Audience: anyone that uses python and/or deep learning.
Notebook: a concrete example can be found in this Jupyter notebook.
Many deep learning frameworks come pre-packaged with image transformers that do things like flip, crop, and rotate images. However, they may not include preprocessing tools that can significantly decrease computation time. Even if they do, its worth knowing at a basic level how they work. Thus, I created this short tutorial that I hope you find useful.
Specifically, I’ll show you how to:
- Convert an RGB image to Grayscale.
- Downsample the image.
- Standardize the image data.
To set the stage, let’s say we’re using a Convolutional Neural Network to classify images. One way to proceed is to feed the ConvNet RGB images, which are 3D tensors (three 2x2 matrices). Another more efficient method is to feed it preprocessed images using the techniques outlined below.
For this example, I’ll demostrate these techniques on a single RGB image called img. We’ll assume it has been loaded and NumPy has been imported.
Convert RGB to Grayscale
Converting a three-channel RGB image to a 1-channel grayscale image is often not only sufficient for classification tasks but also less computationally expensive. The good news is that we need do nothing more than apply a simple dot product to get the desired result.
Note that there are several ways to convert from RGB to grayscale. For the purposes of this tutorial, however, I decided to leverage Matlab’s formula.
A simple one-liner is all we need:
grayscale = np.dot(img, [0.2989, 0.5870, 0.1140])
Downsample an Image
Clearly, the size of an image strongly correlates with processing time. What if there were a way to maintain the key structure found in an image but also decrease computation time? There is! It’s called downsampling.
It, too, is a simple one-liner. Note that I’m using the skimage.measure library here:
downsample = skimage.measure.block_reduce(grayscale, (2,2), np.max)
Lastly, in deep learning we leverage some form of Stochastic Gradient Descent. This means we want our data standardized (mean 0, std 1). While there are typically functions contained in a deep learning framework that do this for us, here’s a simple implementation worth understanding:
standardize = (downsample - downsample.mean()) / np.sqrt(downsample.var() + 1e-5)
You may be wondering why there’s an extra term in the denominator. The 1e-5 is included for numerical stability. Consider what happens if data.var() equals 0. This extra term prevents an error from being thrown so we don’t have division by zero.

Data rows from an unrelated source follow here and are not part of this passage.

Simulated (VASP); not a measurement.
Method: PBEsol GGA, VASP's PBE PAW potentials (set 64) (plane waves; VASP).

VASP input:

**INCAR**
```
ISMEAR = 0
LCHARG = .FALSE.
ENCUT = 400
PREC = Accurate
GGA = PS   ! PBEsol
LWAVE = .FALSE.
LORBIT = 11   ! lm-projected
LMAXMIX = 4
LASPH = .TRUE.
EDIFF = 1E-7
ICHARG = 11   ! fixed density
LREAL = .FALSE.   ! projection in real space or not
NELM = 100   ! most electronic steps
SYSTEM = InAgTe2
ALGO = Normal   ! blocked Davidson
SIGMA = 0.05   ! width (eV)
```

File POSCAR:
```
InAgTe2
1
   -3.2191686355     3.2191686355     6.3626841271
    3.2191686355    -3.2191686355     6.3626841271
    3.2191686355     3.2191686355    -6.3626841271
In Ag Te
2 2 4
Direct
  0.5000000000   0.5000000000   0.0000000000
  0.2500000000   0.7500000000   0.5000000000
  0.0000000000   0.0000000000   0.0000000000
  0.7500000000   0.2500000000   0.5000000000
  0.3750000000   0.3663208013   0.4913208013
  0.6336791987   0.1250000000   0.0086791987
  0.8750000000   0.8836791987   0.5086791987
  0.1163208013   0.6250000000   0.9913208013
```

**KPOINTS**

This brief tutorial showed three image processing techniques, often used together, that can dramatically speed up your Deep Nets. While many frameworks include functions that handle one or more of these techniques, it’s always good to know what’s going on under the hood. Furthermore, understanding the nuts and bolts of these techniques allows you to code your own implementation should a deep learning framework lack a particular function.
Anyway, I hope you found this tutorial helpful.